One might add that, given enough time, without both unity of form and unity of doctrine a church that retains one will eventually lose the very thing it sought to retain.
Thus the Anglican Church which has always fallen into the latitudinarian error of seeking to retain unity of form at the expense of unity of doctrine, is now losing the very unity of form it has sought so long to preserve.
In the currently unfolding Anglican saga, the great cardinal's line of argument will very probably be vindicated. However I wonder what he'd have made of the present state of his (and your) adopted Church: one in which its authority is widely questioned or ignored and where claims to unity of either doctrine or form can scarcely be held up as an exemplar to those of us still on the other side of the fence.
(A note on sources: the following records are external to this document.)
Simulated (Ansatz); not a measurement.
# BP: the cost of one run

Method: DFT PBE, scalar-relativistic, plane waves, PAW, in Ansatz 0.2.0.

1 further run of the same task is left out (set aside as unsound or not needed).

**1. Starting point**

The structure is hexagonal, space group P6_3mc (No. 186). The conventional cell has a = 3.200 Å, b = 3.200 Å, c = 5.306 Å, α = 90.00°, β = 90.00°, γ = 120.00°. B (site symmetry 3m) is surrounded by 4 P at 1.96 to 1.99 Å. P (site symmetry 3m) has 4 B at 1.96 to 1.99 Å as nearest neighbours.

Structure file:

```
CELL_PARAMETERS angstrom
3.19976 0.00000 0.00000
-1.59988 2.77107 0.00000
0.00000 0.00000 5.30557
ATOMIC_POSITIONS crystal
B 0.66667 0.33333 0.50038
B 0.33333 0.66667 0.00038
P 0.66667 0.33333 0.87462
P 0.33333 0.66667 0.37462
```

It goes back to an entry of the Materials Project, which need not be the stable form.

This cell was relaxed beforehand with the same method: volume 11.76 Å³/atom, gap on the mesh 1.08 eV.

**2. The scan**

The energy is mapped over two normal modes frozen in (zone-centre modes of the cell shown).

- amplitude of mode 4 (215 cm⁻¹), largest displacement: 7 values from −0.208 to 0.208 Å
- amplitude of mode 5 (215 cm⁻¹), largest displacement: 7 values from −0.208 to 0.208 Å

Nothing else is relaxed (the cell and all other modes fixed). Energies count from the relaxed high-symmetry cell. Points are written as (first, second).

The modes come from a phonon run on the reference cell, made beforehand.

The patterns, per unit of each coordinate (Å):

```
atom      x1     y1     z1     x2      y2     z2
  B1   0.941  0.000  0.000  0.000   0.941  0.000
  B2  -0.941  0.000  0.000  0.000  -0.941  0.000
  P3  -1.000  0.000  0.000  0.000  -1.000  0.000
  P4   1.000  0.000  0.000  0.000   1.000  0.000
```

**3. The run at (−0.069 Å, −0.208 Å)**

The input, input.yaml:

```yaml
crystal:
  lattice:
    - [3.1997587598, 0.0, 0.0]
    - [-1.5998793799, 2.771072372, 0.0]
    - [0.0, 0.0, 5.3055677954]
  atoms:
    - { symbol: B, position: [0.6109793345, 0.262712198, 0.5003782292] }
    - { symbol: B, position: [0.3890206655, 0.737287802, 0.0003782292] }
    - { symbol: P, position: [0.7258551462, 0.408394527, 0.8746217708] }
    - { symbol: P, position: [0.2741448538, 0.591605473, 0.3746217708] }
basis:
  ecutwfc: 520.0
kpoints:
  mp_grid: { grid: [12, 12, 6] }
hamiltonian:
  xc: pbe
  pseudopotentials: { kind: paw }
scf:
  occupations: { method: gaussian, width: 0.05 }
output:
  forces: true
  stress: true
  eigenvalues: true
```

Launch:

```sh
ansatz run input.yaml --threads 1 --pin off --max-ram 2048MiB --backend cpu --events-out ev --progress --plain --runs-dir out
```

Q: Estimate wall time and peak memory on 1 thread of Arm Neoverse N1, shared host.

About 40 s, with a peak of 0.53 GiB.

In your piece the other day on Ely, you wistfully mention St Etheldreda's Roman Catholic Church. A month or so ago I went to their principal Sunday morning mass. Admittedly their parish priest was away but oh dear, oh dear, oh dear. What a shambles even for a lttle parish church.
Yes, I look forward to reading 'The Path to Rome' but unless the Roman Church can sharpen up its act particularly at grass roots level, I'd be greatly surprised if many current Anglicans will be taking that path.
yes indeed, the Catholic Church has its problems. The big difference is that we have the magisterium...the teaching authority of the church which remains firm. This does not mean, by any stretch, that all Catholics abide by it. Sometimes it becomes nothing more than a wall to crash against, but still the wall is there.
Think of playing tennis. The Anglicans are trying to play tennis without a net. The Catholics have kept the net up. Many Catholics are god awful tennis players and keep batting it into the net. Some have given up the game altogether and others pretend to play squash on the tennis court.
One should not choose according to the awful tennis players, nor be dissuaded by the quality of play, but by which court keeper has retained the net.